“Knowledge is definitely more and more accessible.” You’ve probably heard that many times. That’s true, and it works for the corporate environment as well – companies today cannot ignore the fact that knowledge is also in the hands of employees from now on.
But organizing and sharing knowledge in a corporate environment is complex. Especially when this was originally done by humans for their personal purposes.
For the past years, many of our clients have used Scoop.it as part of their knowledge sharing solutions and there are two major questions we’ve discussed with them: “ Why should I start a collaborative knowledge sharing program” and “How do I get started?”
Here’s our take on these topics.
Why should I start a collaborative knowledge sharing program in my company?
1. Knowledge is no longer in the hands of the experts – it’s everywhere
We’re now into an era of hyper-specialized corporations where every single job requires a strong level of expertise and let’s face it – knowledge dissemination cannot be controlled by a certain elite anymore. Companies should therefore leverage their employees’ knowledge by helping them store, share, categorize and disseminate it to the largest possible number. The aim is that companies can maintain a “common minimum knowledge level” so everyone can carry on with the same amount of information.
2. Knowledge in companies is constantly “moving”
Here’s another thing. Professional workers now move from a company or team to another way more often. And the knowledge gets lost in the process.
That is modern companies’ new curse. And it cannot be beaten without setting up a long-term monitoring system where every co-worker can share its knowledge and expertise.
3. Sharing knowledge increases the company’s visibility and credibility
Knowledge is power – having a deep understanding your competitors, industry, and trends is the foundation of any successful knowledge sharing activity. In the meantime, we are seeing a part of this activity progressively moving outwards: today, more and more companies establish their credibility and thought leadership through sharing employees’ expertise on social media, blogs, newsletters and so on.
Companies now understand that they’re more than a simple brand, logo, or product. They are experts on a range of topics. And this is definitely an asset in marketing.
How to set up a knowledge sharing program?
1. Collaboration is key
If you think that corporate knowledge sharing is a specific job and is the responsibility of specific people in the company (market intelligence analysts, for instance), you’re wrong.
Sure – organizing, setting up, and disseminating content may be the responsibility of one specific department, but at least, submitting content should be of everyone’s concern. Your knowledge sharing program, therefore, must be collaborative to make sure everyone’s knowledge is included. Of course, it’s necessary to define roles in the platform and grant different levels of access, based on the sharer’s position in the company.

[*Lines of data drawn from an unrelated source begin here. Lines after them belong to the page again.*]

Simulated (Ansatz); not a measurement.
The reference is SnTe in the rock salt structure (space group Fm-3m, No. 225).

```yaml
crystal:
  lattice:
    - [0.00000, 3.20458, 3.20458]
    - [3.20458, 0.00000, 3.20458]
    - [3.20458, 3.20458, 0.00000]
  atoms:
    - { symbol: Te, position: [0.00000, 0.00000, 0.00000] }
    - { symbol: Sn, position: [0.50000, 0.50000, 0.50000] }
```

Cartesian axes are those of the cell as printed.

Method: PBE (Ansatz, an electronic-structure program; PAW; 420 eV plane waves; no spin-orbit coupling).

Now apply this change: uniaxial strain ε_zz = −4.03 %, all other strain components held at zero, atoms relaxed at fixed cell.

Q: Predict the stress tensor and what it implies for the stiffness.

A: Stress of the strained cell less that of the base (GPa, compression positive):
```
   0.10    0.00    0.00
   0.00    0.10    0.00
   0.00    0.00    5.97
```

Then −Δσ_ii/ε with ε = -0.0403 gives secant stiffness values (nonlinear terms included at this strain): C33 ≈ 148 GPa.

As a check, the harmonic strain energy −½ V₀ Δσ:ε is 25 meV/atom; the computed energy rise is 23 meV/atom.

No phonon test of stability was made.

2. Distribute content where your readers are
Traditional knowledge sharing platforms tend to forget about readers. Or they simply force them to consume content on the actual platform.
Don’t forget – we live in a hyper-connected world where tools are multiplied.
Therefore, offering content where the readers already are is vital if you want to integrate it smoothly into their day-to-day activities. Don’t make it look like a burden for them.
Lots of knowledge sharing projects are cut because of this – instead, make sure the readers are taken into account at the conception stage of the project.
3. Share to the largest number and do not neglect security matters
Security in knowledge sharing is a core topic – some pieces of content are pretty sensitive and aimed at being shared internally only. Other forms of content, however, can be shared with the world without any problem. Defining the required level of privacy for each audience is essential and it has to be done prior to choosing a software. Then, the platform must address security concerns in a very easy way if you don’t want to lose your readers.
4. Automate content monitoring but keep content selection human
Automating content monitoring is definitely a thing today. Lots of algorithms, search engines, and alerts help employees discover relevant content without having to make long and painful research. Automating 100% of the process would be a mistake though – algorithms, as powerful as they can be, would fail to tell you which pieces of content are key. On the other hand, an expert would be quick to cherry pick the best content among automated suggestions.